Guest Opinion//November 11, 2019
We don’t have government-run grocery stores, clothing outlets, coffee shops, automobile retailers, or smartphone stores. Each day we buy most of the goods and services we use from private sellers – entrepreneurs and enterprises that make the things we need and want. We often take this process of voluntary exchange for granted, not appreciating how valuable it is to have such magnificent choice and variety available to us every day, in most areas of our lives.
But when it comes to education, the assortment of options available to most families is alarmingly limited. The vast majority of children in the U.S. attend a government-run school, assigned to them based on their zip code. It is like being told that we must buy our bread from the one assigned market nearby, or our shoes from the government-run shoe factory in our neighborhood. We couldn’t imagine such restrictions on food and clothing and other human necessities, but many of us routinely tolerate – even champion – restricting education choice.

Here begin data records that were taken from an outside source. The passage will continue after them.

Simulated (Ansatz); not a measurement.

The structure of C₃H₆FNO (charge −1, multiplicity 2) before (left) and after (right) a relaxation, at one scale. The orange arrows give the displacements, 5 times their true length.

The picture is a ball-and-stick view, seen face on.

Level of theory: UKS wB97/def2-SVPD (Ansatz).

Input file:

Fortunately, the people of Arizona recognize that education, like food and clothing, is too important to be left to government providers alone. The state is a pioneer in education choice, enacting the first education savings account program in the country, as well as a variety of tax-credit scholarship programs that give children access to expanded education options. The number of Arizona children attending charter schools has also continued to climb over the years to nearly 200,000 students in over 500 schools, offering more choice beyond a district assignment.
This robust climate of educational freedom has led to a surge of innovation and entrepreneurship. Visionary parents and enterprising educators recognize mounting parent demand for more educational options, and build new learning models to satisfy that demand. Each model has its own features and its own approach, and Arizona parents can increasingly select the one that is the best fit for their child and family. A free and open education market is the best mechanism to meet the diverse preferences and needs of a pluralistic society.
Entrepreneurs are the ones who drive educational innovation to meet these diverse preferences and needs. They create possibilities that don’t exist or they improve upon existing offerings to add value. Arizona entrepreneur, Kelly Smith, built the fast-growing network of Prenda micro-schools after feeling that the education his eight-year-old son and others were getting was more focused on coercion than on autonomy and self-determination. An MIT graduate who sold his software company in 2013, Smith launched Prenda with seven kids in his home in January 2018. Today, there are 80 Prenda micro-schools throughout Arizona, serving about 550 children in grades K-8.
At $5,000 per student per year, Prenda micro-schools are a fraction of the cost of many other private options and about half the cost of the Arizona average per pupil expenditure. Most Prenda students receive access to educational funding through one of the state’s education choice mechanisms or through the Sequoia Choice charter program that supports distance learning models. In addition to costing less than traditional schooling, private alternatives like Prenda are much leaner, less bureaucratic, and more directly accountable to parents, who can leave if they are not satisfied. Liability concerns and operating costs are also shifted to private entities and out of the public domain, thus relieving taxpayers of these additional financial burdens.
Tom Bogle launched a Prenda school in his Maricopa home earlier this year. A former public high school teacher, Bogle left the classroom after five years of teaching because he thought that the rigid structure and standardization of mass schooling wasn’t good for young people. “There is a level of emotional damage that that kind of structure has on students,” says Bogle. “It doesn’t prepare them for the future and actually damages their ability to prepare themselves for the future.” Bogle ended up homeschooling his own children with a self-directed approach. He became increasingly interested in alternative education models and teamed up with Prenda to help more students, as well as teachers. “Prenda is creating opportunities for teachers who hate the system they work in to get out and feel good about what they are doing again, to feel good about helping kids,” says Bogle.
By opening up the education marketplace and relying less on government provision of education, Arizona is leading the way in creating more and better education opportunities for young people through entrepreneurship and innovation.
Kerry McDonald is a senior education fellow at the Foundation for Economic Education and an adjunct scholar at the Cato Institute. She is the author of Unschooled: Raising Curious, Well-Educated Children Outside the Conventional Classroom.